We are steeped in sin. We are men and women of unclean lips living among a people of unclean lips. And the lips only reveal what is in the heart.

No, the Christian is very much still dealing with sin every day. And the danger to fellowship with God, John says, is not so much in the sin, but in the denial of it. That’s what destroys fellowship.

In fact, it’s only the servant of God who really gets it where sin is concerned. The sinner in the world, oblivious to the nature of God and the magnitude of his own failure, sees himself as really not such a bad sort. This is the wickedness and the giant, screaming falsehood of systems of religion that imply, suggest or teach that there is anything at all that one can do — any act or combination of acts one can perform — that will appease God or bring man closer to God.
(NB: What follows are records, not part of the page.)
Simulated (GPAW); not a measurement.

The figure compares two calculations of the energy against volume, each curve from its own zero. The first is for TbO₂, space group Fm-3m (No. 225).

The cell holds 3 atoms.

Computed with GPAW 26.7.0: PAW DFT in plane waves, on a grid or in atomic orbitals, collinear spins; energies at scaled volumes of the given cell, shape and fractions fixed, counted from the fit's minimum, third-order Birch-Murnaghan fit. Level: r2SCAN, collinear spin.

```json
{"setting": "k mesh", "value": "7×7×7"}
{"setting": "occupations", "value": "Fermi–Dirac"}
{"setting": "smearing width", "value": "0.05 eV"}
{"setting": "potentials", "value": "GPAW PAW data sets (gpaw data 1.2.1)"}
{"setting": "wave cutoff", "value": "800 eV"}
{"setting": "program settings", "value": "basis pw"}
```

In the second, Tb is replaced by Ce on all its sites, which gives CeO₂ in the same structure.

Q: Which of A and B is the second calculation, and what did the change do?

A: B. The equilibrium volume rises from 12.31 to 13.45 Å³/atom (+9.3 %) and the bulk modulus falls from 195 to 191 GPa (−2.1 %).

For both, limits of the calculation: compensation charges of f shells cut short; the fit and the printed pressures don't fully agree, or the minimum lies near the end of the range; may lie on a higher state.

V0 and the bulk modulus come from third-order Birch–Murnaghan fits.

These systems both soft pedal and soft peddle the vileness of sin. They utterly underestimate the holiness of God. In him is no darkness at all.

God’s Provision

John stresses both truths here: God is absolutely holy, and we remain, though saved by grace, both sinful and sinners. But he goes on to say “If anyone sins, we have an advocate with the Father”. Provision for our sin and failure has already been made.

For all of the Lord’s servants who recognize in the presence of God their own complete inadequacy, the Lord provides what they need: reassurance of the fact that God is perfectly capable of dealing with the issue — and a job to do despite it:
  • Isaiah, worried about the sinfulness of his speech, receives a burning coal from the altar as a remedy with the reassuring message that “your guilt is taken away, and your sin is atoned for”, and then is promptly told “Go, and say to this people …” The man of unclean lips is given a job to do with his lips.
  • Peter receives a boatload of fish after an entire night of fruitless effort. Far from jumping for joy at the catch, he feels terrified, inadequate and occupied with his own sinfulness. He thought the solution was for the Lord to give up on him entirely. Maybe that would actually be easier. But the Lord reassures him, “Do not be afraid” and gives him a bigger and more important task to perform, saying “from now on you will be catching men.”
  • A dead man is no use to anyone. John, lying at the feet of the glorified Christ like a dead man, receives first of all the reassuring touch of the Saviour: “He laid his right hand upon me”, and much the same message: “Do not be afraid”, followed by the command, “Write therefore …”
Do you ever feel inadequate to the task of serving God and having fellowship with him? You absolutely should. But we need to remind ourselves that the Lord both takes our sinfulness and inadequacy into account in all his dealings with us, that he has made provision for it in the person of his Son.

And he’s given us a job to do in spite of it.